Last week seemed like an ordinary week. As ordinary as it gets while traveling the world and bootstrapping a startup.
Until we started getting some strange emails in our inbox:
What’s this about? I plugged it into Google translate out of curiosity. It’s an automated response. The recipient is on vacation.
Cool, someone in China is trying Canny out! They invited a teammate to their team, and they’re on vacation. No big deal.
But then the next day I woke up to a dozen more emails like this:
Okay, what’s going on? If this many people are sending automated responses, how many emails are they sending?!
I did a quick database query to count teammate invites. My heart sank. They had sent 80k over the past week. Holy heck. We’re under attack. They’re programmatically sending thousands of HTTP requests which are resulting in us sending emails.
But why? Why would someone want to invite random people to their team on Canny? What’s in it for them? Are they just having fun? Ugh.
That’s what I thought at first. Then I took a look at one of the emails they sent:
That’s a weird company name. That doesn’t look legit at all.
I shared it with a teammate who can read Chinese. He instantly identified it as spam. They’re telling people to join a QQ group to get discounts on online gambling.
They’re using Canny to send people email spam. We pay to send their emails. We take the deliverability hit when people mark our emails as spam. Oh hell no, I don’t think so!
Stopping the Attack
We took a few immediate steps to stop the attack.

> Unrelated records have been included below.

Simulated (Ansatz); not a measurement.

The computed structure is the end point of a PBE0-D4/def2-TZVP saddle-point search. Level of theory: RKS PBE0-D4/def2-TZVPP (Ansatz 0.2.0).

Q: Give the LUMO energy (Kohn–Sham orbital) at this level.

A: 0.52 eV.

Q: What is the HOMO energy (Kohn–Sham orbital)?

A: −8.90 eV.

First, we deleted their Canny account. This way their requests would fail instead of triggering emails. We found a small handful of user and company accounts associated with this bad behavior. We removed them all.
Next, we blacklisted their IP address. They were sending every HTTP request from the same IP address. We simply added it to our blacklist in AWS WAF (Web Application Firewall). Their requests could no longer hit our servers.
At this point, they would have to create a new account, and use a different IP address to start the attack again. This isn’t too hard, but buys us time to think about how to avoid this attack in the long term.
Finding an 80/20 Solution
We’re an early-stage startup. We don’t have a team of security engineers to devote weeks to this. Every minute spent protecting ourselves is a minute that could have been spent on growth.
That’s why it was important that we find an 80/20 solution. Something good enough to make Canny an undesirable target, but nothing more. No over-engineering.
We put ourselves in the shoes of the attacker. We realized that picking which SaaS you want to send your email spam is a lot like picking which bike to steal.
Nicer bikes are more valuable, but have more protection. The thief must optimize for the nicest bike with the least amount of protection.
As long as your bike has at least as much protection as other similarly valued bikes, it won’t get stolen. This is because there are easier targets – the thief can make more money with less effort.
This makes it clear why early-stage SaaS apps are a target for email spammers: they’re an easier target. They have fewer resources to invest into security than big companies.
So how do we make our SaaS harder to attack?
1. Block Obvious Attacks
Some behavior is obviously malicious. For example, someone sending requests faster than humanly possible. This can easily be blocked using rate-based rules in AWS WAF.
But you have to be careful. You don’t want to block a paying customer from doing something legitimate. You have to be thoughtful about what you can and can’t block.
We made a list of obviously bad behavior and blocked it all via either AWS WAF or our server application.
2. Better Awareness
The attack went on for several days before we even realized we were under attack. In that time they significantly ramped up volume. They probably thought we hadn’t noticed, so they could send more. They were right.
If we can immediately realize when we’re under attack, and act, this minimizes attacks. It also shows attackers we’re on to them. They’ll probably move on to another target then and there.
We created a new #fraud thread in Twist. We made a list of suspicious events, like a user sending more than 10 team invites in a day. Whenever this happens, the server pings our #fraud thread.
This behavior could be legit: maybe someone is inviting their entire team. That’s why we chose to send notifications for these events instead of outright blocking them. They warrant a quick manual review, but aren’t necessarily bad.
I hope you enjoyed our story. It was definitely unexpected and stressful, but we came out of it smarter and stronger.
If you work at an early-stage SaaS company, or someday want to, here’s a quick list of the most important takeaways:
- As an early-stage SaaS company, you are a target. You have less security than your larger peers. Think especially hard if you have a free tier/trial and send emails that contain user generated content.
- Awareness is crucial – know when you’re being attacked. Think about how people might attack you, and what would make you aware that it’s happening. It’ll probably only take a few minutes.
- Don’t over-engineer. It’s easy to dream up the perfect solution to every fraud problem you’ll ever have. Don’t. Your time is valuable. Find a solution that delivers 80% of the value in 20% of the time.